Historical manuscripts, book rarities, a music archive and a collection of a postal printing house: under the "Book Spot" we talk about the unique libraries of the world. Today is about the British Library.
The National Library of Great Britain celebrated its 50th anniversary in July. It seems that this is a very short time for such a well-known institution. And this is true! The truth is that the library became a single structure only in 1973, uniting the Library of the British Museum, the National Central Library and the National Library of Scientific and Technical Literature.
The British Library is now the largest research base in the world. More than 170 million items are stored here, including artifacts from all eras of written civilization. Here you can, for example, get free consultations on the development of your small business or project. And a library ticket is issued to any visitor.
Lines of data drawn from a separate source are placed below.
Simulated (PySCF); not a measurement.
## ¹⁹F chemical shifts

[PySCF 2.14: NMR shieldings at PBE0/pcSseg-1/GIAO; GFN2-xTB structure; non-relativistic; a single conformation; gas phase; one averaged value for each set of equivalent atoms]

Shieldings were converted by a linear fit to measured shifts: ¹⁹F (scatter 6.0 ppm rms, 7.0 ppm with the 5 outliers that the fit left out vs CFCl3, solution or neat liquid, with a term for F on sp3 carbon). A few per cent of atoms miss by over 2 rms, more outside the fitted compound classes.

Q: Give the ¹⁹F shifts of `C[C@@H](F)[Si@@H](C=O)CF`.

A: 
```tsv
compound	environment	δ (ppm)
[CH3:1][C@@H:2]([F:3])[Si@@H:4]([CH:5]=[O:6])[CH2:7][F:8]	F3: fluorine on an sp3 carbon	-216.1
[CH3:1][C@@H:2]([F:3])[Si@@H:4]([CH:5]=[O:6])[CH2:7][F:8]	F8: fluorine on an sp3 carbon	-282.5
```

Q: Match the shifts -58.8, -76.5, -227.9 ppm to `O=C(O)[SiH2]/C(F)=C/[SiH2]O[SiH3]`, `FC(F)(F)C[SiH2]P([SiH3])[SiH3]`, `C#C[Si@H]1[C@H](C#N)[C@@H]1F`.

In 1997, the library moved to its own building, an enormous red-brick modernist building in St. Pancras, designed by Colin St. John Wilson and M.J. Long. Upon completion of the construction, Sir Wilson was even knighted! The Royal Library of George III has a special place here - a high glass tower in the heart of the building, where anyone can enter with a library ticket.
Until 1997, the library was located within the British Museum with its famous Round Reading Room, where Charles Darwin, Karl Marx, and Virginia Woolf, among others, used to read books. The library had the collection of King George III ("Royal Library"), the manuscripts of Sir Robert Cotton, and other collectors. Treasures in the Museum's Library include the Gutenberg Bible, first editions of Shakespeare, and Chaucer's Canterbury Tales.
What else can you find in the library? For example, The British Library Sound Archive! Imagine 185,000 recordings ranging from classical and popular music to wildlife recordings and interviews.
The richest collection of newspapers and periodicals. Virtually EVERYTHING that has been published in Britain since 1840, as well as many publications from around the world. 52,000 titles in total!
There are also many separate collections, such as The India Office Records, an archive of the colonial administration in East India, or The Theater Archive Project, dedicated to the history of British theater.